Boring Software


I’m growing old. I’ve worked in companies in different sizes - small, medium and large and have worked on multiple projects - sucessful and failed for long enough that I’ve started to form strong opinions.

Now, I’m not Gandalf wise.. but at least I’d like to believe that I’m tending there.

Shiny

In my early days of programming (like most engineers) I was most excited by the latest shiny tools in the news.

The software industry similar to the fashion industry (not that I know anything about fashion) always has some fashionable trend of the month. Currently React Native is passe and native iOS and Android programming is fashionable. GraphQL is cool and REST is not. You’ve got to be using microservices. And also re-writing in Kotlin.

Cost $$$

Modern software is complex. I get shocked with the number of dependencies that projects require. With so many dependencies it is hard (I’d argue impossible) to be aware of the complete details of system.

I also need to work on multiple projects at the same time. These projects are in multiple languages. One java project actually uses 3 functional programming libraries. All of these libraries have slightly differerent meanings of flatMap. Essentially the cognitive overhead of all of these choices has an enormous cost in terms of maintenance and shipping new features. In the small, these choices have valid reasons; but in the large they have a massive cost. xkcd had a similar comic on standards-

Release

Ultimately what we release to customers and at what cost is what matters. We should try and architect simple solutions that meet business requirements. Use proven solutions that you can support. Some better ideas-

  • Build monoliths. After understanding usage patterns, you can split into microservices if needed. And if you cannot share libraries effectively to write a good monolith, then you certainly will fail writing microservices
  • Understand your stack and failure modes.
  • Write good tests and automate builds and deployment.
  • Use feature flags and ship and release more often
  • Use metrics to understand how code is behaving in production.
  • Update dependencies often. Refactor code often
  • Release often with minimal changes to catch failures early

If there is a valid need for something new; run verifiable experiments and adapt. Change is necessary. Just don’t blindly follow.

Other Tough problems

A primary reason that engineers like new shiny tools is the challenge of learning something new. As appealing as that it; looking at the bigger picture is also important.

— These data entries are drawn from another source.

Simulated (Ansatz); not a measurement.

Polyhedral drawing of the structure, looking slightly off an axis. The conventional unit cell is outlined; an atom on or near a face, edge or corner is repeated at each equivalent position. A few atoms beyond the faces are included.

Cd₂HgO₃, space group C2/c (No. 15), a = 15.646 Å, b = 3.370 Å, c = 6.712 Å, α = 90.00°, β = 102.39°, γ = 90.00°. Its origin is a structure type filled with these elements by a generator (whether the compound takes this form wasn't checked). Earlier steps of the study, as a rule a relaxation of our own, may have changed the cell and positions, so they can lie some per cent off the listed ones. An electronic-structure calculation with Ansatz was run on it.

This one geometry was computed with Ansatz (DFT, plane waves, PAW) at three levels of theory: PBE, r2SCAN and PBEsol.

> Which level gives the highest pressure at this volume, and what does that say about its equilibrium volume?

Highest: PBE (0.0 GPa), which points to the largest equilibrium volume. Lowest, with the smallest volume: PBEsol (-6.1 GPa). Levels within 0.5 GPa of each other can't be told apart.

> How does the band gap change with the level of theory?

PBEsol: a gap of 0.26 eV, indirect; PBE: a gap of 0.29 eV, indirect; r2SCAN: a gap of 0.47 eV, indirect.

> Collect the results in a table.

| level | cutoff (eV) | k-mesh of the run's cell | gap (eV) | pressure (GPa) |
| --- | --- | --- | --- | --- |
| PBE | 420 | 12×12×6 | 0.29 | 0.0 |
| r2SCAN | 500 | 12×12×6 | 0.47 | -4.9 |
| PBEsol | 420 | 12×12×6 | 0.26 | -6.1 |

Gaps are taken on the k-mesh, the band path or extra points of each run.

Here are some tougher problems to solve-

  • Designing software with Minimal architecture
  • Finding product market fit for a problem. Creating something new that is useful is enormously difficult. In a smaller scope, figuring out what features are important to your customers.
  • Reducing technical debt actively while shipping new features.
  • Reducing cost by standardization and reuse of solutions.
  • Building a high performing team.

More

A fantastic blog by Dan McKinley on choosing boring technology which actually mirrored my thought pattern almost in the same way!

Onwards to even more experiences and learning.